Measuring pin capacitance

Discussion in 'General Electronics Chat' started by Distort10n, May 16, 2008.

  1. Distort10n

    Thread Starter Active Member

    Dec 25, 2006
    429
    1
    I am trying to measure input capacitance on the IN pin for the PI5V330S:

    [​IMG]

    The yellow top trace is my input signal from an Agilent 80 MHz arbitrary generator: 1 MHz square wave, 5Vpp @ 2.5Vdc.

    The three bottom traces are the results of my measurements under these conditions:

    1) Open - the trace is actually cut so a piece of wire is shorting the trace back together. No part is in the socket so the trace is an open.

    2) A 10kΩ resistor is soldered across the cut trace. No part is in the socket. Measured at the 'open' end of the resistor.

    3) A 100kΩ resistor is soldered across the cut trace. no part is in the socket. Measured at the 'open' end of the resistor.

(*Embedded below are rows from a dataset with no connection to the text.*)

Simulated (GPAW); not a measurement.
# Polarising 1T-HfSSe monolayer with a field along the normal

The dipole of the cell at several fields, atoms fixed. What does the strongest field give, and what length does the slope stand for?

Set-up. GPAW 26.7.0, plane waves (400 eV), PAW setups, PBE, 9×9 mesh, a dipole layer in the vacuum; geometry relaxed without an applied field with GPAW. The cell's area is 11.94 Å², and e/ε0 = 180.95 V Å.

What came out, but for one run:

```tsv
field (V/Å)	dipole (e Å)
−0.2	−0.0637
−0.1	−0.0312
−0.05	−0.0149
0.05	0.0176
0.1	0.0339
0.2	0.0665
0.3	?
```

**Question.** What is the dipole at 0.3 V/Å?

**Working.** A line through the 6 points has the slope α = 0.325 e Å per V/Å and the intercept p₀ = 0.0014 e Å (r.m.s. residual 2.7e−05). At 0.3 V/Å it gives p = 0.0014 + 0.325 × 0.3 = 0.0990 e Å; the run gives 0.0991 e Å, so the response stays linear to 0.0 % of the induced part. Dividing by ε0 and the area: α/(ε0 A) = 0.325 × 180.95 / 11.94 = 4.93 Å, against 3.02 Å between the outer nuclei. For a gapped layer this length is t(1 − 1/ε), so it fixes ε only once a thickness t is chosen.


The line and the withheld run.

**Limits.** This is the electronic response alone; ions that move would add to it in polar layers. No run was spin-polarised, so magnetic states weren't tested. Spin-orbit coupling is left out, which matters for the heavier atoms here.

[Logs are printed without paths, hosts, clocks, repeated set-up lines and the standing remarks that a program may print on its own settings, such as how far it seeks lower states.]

    It is obvious that there is parasitic capacitances on the board. I calculate in the ~8 pF. I was hoping that is good news because then I would be able to place the part in the socket, and back calculate the pin capacitance since the part specifies 6 pF MAX. ASSUMING 6pF, then that is double the amount of capacitance so I should see that reflected in the rising edge of my square wave.

    But I do not.

    The waveform barely changes, so I must conclude that the pin capacitance is really, really, low or something else is amiss.

    Any other suggestions (rather than an LCR meter - sucks BTW) to measure pin capacitance?
     
  2. SgtWookie

    Expert

    Jul 17, 2007
    22,182
    1,728
    Just to get it straight:
    M1 - Yel, top display - 1MHz in
    M2 - Pnk, trace cut
    M3 - Blu, 100k resistor
    M4 - Grn, 10k resistor

    6pF is the MAX specified for the input; there is no "typical" spec. If it works, then you're good to go.
     
  3. mrmeval

    Distinguished Member

    Jun 30, 2006
    833
    2
    If you really need that detail find out how the manufacturer tests it. I know some tests are in the datasheet but some either are not or are 'industry standard'.
     
  4. Distort10n

    Thread Starter Active Member

    Dec 25, 2006
    429
    1
    Correct.

    Good point about the MAX specification. What I could do is solder a capacitor from the trace to ground and still leave the trace open. I could see what a 1.2pF cap does to the waveform.
    The conclusion could very well be that the input capacitance is <1pF.